Public Health Programs Monitor (PHMP)

Embargoed until April 8th, 2026

The Public Health Programs Monitor (PHPM) tracks federal public health programs and activities to provide overviews about federal health promoting programs and their shifts due to major federal changes. It includes an interactive dashboard with program overviews, as well as other resources that document both early and ongoing challenges facing federal health promoting programs. The analysis and narratives help explain trends that data alone cannot show, including how well programs are able to operate—even when they are fully funded.

This effort starts by identifying and summarizing programs and offices within the U.S. Department of Health and Human Services (HHS) deemed at risk due to being proposed for elimination in the President’s Fiscal Year 2026 Budget Request and preliminary federal budgetary information, and/or proposed to be reorganized elsewhere in HHS. The dashboard describes the program or activity’s role in public health and the communities and populations they serve and provides updates on funding changes that have occurred in the past year. Importantly, as HHS programs affect the public’s health, we include them in this initiative even if they are not traditionally labeled as public health programs. This work will be updated as new information becomes available, with opportunities for public input and feedback.

What content is currently included in this initiative?

The PHPM initiative includes: (1) a dashboard documenting public health infrastructure changes and (2) brief explanations that help put the dashboard information in context.
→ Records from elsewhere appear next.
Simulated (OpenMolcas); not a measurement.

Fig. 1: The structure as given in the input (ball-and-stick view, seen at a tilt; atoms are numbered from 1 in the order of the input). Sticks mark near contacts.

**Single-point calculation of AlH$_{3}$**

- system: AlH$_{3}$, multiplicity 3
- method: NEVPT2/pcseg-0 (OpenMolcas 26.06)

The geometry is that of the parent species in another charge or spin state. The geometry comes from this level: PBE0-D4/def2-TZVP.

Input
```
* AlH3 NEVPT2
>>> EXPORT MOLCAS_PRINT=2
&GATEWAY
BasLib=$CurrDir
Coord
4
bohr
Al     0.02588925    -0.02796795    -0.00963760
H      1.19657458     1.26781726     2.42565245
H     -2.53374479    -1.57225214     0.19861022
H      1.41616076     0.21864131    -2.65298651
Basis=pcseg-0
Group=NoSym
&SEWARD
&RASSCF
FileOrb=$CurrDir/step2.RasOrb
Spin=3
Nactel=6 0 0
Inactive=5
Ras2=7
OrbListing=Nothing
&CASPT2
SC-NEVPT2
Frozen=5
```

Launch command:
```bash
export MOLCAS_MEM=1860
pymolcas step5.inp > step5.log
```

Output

Dashboard: This tool contains information about

    • Issue Areas: Programs are tagged based on what public health issue areas they address
    • Population Focus: Programs are tagged to show what communities and/or individuals have been served by a program.
    • Grantee organization level: Indicates organization types that have received funding from these programs, if applicable.
    • Reorganizations: Indicates whether a program was proposed to be reorganized to a newly created area of HHS.
    • Website activity: Most recent updates and status of programs webpages.
    • Budget and Funding: Where available, proposed and final budgetary information from FY25 to the present.

Briefs: The dashboard does not currently contain every part of the policy landscape affecting health promoting programs (such as executive orders, legislation, community impact, workforce changes). As this initiative progresses, we will continue to provide context through these tools that will help put the dashboard information in context.